The Alphabet share price has continued to rise this morning in line with its consistently positive direction in recent months despite confirmation France’s competition regulator has slapped Google with a €500 million fine. The fine was dished out for violations of a previous order issued for it to reach agreement with publishers on licensing deals allowing it to use snippets of articles in its search results.
The watchdog ruled Google had not subsequently pursued negotiated agreements with publishers in good faith. As well as the fine, the search engine giant has been ordered to prepare and present a new set of proposals on how it plans to compensate publishers for using their content within two months. Failure to do so could result in new fines of up to €900,000 a day.
The fine could be used as a precedent by other international regulators and will further fuel the discussion around whether Google and other dominant internet platforms like social media giants Facebook should help fund quality online journalism.
Publishers have spent years pushing for financial compensation from Google when it displays excerpts of their content in ‘snippets’ that form an increasingly large part of search results served to answer user queries. Users often receive the information they are looking for from such snippets without actually clicking through to the website of the publisher, meaning they get no discernable advantage to Google using their content.
The tech giant, however, does because the content publishers pay to produce drives traffic to the search engine which Google benefits from by the advertising income it generates and other services offered.
Google argues snippets from articles appearing in its search results drives traffic to publishers websites and apps for free. And that publishers voluntarily choose to have their pages indexed by Google and included in search results. The counter argument is that Google’s near-monopoly position as a search engine across much of the world leaves publishers with little practical choice.
Regulators and policymakers are increasingly siding with the publishers and are concerned the dominant position the tech giants now hold across many business verticals, including as a gateway to news and other journalistic content is hurting competition. The Australian government has already insisted Facebook and Google negotiate licensing deals with publishers and given themselves the power to set fees in the event of a failure between parties to reach an agreement.

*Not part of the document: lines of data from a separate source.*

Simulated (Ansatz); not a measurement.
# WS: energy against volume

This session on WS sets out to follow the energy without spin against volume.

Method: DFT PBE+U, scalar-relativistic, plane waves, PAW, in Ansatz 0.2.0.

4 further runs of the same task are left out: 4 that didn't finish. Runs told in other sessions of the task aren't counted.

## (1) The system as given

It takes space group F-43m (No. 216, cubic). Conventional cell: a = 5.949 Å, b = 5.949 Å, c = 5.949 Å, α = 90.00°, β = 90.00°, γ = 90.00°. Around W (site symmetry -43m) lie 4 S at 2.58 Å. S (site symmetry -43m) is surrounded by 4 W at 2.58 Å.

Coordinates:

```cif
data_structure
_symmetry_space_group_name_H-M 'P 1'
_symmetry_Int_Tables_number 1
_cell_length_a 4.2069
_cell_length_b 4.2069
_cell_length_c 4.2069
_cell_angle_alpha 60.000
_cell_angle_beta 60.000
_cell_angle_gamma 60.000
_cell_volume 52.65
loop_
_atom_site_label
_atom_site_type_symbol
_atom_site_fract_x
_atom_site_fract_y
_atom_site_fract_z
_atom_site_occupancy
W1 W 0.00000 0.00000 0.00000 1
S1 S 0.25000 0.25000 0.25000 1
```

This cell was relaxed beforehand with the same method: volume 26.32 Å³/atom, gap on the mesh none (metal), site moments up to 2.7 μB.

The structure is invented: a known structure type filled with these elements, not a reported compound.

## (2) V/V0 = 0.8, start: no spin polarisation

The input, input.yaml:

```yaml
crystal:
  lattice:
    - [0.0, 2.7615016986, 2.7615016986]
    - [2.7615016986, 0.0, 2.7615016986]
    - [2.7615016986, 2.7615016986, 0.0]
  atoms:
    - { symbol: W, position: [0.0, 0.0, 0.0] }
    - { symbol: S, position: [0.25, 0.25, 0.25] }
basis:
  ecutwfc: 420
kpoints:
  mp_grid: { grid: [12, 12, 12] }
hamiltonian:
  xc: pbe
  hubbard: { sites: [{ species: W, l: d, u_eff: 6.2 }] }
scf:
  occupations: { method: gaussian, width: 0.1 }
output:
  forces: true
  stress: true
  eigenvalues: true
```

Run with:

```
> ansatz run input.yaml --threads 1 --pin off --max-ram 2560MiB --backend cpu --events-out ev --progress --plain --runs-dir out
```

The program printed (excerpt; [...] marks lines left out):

France’s antitrust regulator commented this morning through its head Isabelle de Silva:
“When an authority decrees an obligation for a company, it must comply scrupulously, both in the spirit and letter [of the decision]. Here, this was unfortunately not the case.”
Google responded through a spokesman.
“We have acted in good faith throughout the entire process. The fine ignores our efforts to reach an agreement, and the reality of how news works on our platforms. To date, Google is the only company to have announced agreements on neighbouring rights.”